No, behind that door is not the rest of the apartment. Behind that door is a triangular blue-tiled bathroom, complete with a triangular blue-tiled shower. It’s a good thing you’re thin; otherwise you might not be very clean, if it were you who had lived in this apartment.

But you didn’t live here. She did. This was the first apartment she looked at, and she signed a year lease – her first lease of any kind. She was charmed by the woodburning fireplace. She was charmed by the miniature refrigerator and the two-burner stove and the tiny sink. She was charmed by the wardrobe, and the black and white tiled floor, and the big window that looked out on the street. She liked the fact that it was one block from the subway, and three blocks from the garden, and three blocks from the river.

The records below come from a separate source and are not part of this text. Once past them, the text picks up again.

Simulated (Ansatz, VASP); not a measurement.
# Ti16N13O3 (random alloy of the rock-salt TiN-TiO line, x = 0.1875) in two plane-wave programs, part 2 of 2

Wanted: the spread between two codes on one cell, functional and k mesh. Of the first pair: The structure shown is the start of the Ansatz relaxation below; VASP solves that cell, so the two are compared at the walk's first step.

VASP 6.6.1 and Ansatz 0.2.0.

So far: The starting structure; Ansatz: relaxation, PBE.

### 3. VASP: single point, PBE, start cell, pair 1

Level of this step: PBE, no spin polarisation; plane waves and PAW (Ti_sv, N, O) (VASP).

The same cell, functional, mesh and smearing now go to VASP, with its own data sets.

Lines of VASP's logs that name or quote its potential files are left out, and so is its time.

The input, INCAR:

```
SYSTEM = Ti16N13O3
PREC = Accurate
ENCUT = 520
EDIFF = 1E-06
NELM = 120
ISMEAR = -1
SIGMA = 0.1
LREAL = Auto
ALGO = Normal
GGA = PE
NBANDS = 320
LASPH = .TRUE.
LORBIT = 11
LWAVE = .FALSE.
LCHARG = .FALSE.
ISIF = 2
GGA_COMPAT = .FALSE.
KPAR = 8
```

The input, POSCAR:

She imagined sitting in front of that window typing the student papers that would pay the rent. She imagined her friends walking by her window on their way to the garden, or 7-11, or the ice cream store, and she imagined them tapping on her window – it was street level – and calling in to see if she was there. She imagined that if she wasn’t too busy, she would put on her shoes and run out and go with them wherever they were going. She imagined that on hot summer nights, if she couldn’t sleep, she would go out in the dark and walk to the river and lie on the grass to feel the breeze.

All this came true.

At night, in front of the fireplace, she unrolled the camping pad she had found on garbage night. If it was a cool night she walked to the 7-11 and bought a Duraflame log and lit it and lay before it watching the blue and yellow and orange Duraflames. She slept in her clothes because she was in a phase where she liked to get up and be instantly ready for the day. No muss, no fuss. One night she woke to find that her white shirt was slowly burning up. But she was wearing a tee-shirt underneath. Phew. No harm done.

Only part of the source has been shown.